Jan 26, 2026
AI Visibility Study: Design & Prototyping Tools
A GEO Advisor study on how UI and UX design tools appear in AI search. Based on 300 prompts, we analyze which platforms get recommended, how they are framed, and which buying signals drive AI visibility.
Content
Why we ran this study
At GEO Advisor, we run cross-category benchmarks to understand how software products appear in AI generated answers. As designers, founders, and product teams increasingly ask AI which tools to use, visibility inside models is becoming a meaningful distribution channel.

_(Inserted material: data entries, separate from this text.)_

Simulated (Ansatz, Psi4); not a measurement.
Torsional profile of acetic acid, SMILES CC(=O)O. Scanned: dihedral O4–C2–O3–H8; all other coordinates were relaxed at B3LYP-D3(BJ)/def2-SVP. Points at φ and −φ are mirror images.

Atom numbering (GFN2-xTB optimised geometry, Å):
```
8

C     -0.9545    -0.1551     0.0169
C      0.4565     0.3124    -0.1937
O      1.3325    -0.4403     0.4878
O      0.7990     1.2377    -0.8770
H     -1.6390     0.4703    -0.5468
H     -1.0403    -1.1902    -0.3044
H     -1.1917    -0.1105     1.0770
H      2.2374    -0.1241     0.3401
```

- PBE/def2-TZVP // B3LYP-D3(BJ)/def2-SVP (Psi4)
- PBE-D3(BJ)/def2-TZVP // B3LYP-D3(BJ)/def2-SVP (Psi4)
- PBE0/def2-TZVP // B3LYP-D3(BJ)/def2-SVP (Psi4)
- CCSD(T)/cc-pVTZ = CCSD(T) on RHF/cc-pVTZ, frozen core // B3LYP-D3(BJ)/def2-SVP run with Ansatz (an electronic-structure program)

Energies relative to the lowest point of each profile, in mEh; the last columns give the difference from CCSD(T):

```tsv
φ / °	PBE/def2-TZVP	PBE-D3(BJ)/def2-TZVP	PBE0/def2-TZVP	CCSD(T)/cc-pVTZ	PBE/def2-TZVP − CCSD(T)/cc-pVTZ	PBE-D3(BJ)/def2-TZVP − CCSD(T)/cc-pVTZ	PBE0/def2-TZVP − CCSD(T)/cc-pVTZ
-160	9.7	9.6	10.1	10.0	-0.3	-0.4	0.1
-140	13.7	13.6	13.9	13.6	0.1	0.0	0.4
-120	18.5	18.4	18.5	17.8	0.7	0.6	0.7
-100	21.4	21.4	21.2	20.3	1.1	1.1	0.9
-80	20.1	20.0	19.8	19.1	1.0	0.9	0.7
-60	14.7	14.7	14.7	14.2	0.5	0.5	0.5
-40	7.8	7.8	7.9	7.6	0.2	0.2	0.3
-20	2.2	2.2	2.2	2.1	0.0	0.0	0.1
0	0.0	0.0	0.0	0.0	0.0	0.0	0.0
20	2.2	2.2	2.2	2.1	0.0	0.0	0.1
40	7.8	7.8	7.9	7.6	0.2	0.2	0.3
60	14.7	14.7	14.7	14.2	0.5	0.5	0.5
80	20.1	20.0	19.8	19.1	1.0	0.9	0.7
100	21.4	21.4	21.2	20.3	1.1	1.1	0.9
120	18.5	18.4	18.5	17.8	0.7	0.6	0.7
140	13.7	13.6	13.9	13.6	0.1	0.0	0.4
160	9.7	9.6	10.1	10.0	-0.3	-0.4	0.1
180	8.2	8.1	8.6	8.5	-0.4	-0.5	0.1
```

This study focuses on UI and UX design and prototyping tools. We wanted to understand which products AI recommends, how they are positioned, and what tradeoffs consistently shape sentiment.
Methodology
We tested 300 design-related prompts covering:
Tool recommendations by team type
Prototyping and collaboration workflows
Comparisons between leading platforms
For each brand, we measured:
Mention rate
Sentiment
Share of voice
We combined these signals into a single AI Visibility Score and analyzed how models describe strengths and limitations.
Top results
Figma — 98.7
Mentioned in 79.5 percent of queries
Share of voice: 53.8 percent
Figma overwhelmingly dominates AI visibility in design tooling. Models consistently treat it as the default collaborative design platform for modern teams.
Strengths surfaced by AI:
Real time collaboration across teams
Mature design systems with components and tokens
Strong alignment with how product teams scale design
Tradeoffs surfaced by AI:
Pricing and plan limitations as teams grow
Lack of offline access becoming a constraint in some environments
Figma wins because AI sees it as infrastructure, not just a tool.
Framer — 74.4
Mentioned in 36.4 percent of queries
Share of voice: 24.6 percent
Framer appears when the context shifts toward interactive, high fidelity prototypes and production-ready design. AI often frames it as powerful, but specialized.
Strengths surfaced by AI:
Code powered, React-like components
High fidelity interactions and animations
Strong bridge between design and implementation
Tradeoffs surfaced by AI:
Steeper learning curve compared with visual-first tools
Debugging complexity and pricing friction for non-technical teams
Framer is recommended when teams value realism and execution over accessibility.
Canva — 60.8
Mentioned in 31.8 percent of queries
Share of voice: 21.5 percent
Canva shows up as the fast, beginner-friendly option. AI recommends it for lightweight design needs and non-designer workflows.
Strengths surfaced by AI:
Template driven design and drag and drop workflows
Brand kits that simplify consistency
Very fast time to value
Tradeoffs surfaced by AI:
Limited depth for advanced design systems
Pricing and perceived value cap its role beyond lightweight use cases
Canva wins on speed and accessibility, but AI rarely frames it as a scalable design platform.
Big takeaway
In design tooling, AI strongly favors collaboration, shared systems, and scalability. Platforms win visibility when they align with how teams actually work together across design, product, and engineering.
At the same time, pricing friction, learning curves, and offline constraints meaningfully shape where AI draws the line between default recommendation and niche use case.
For design tool vendors, AI visibility is not just about features. It is about whether the product maps cleanly to real team workflows and scales with them.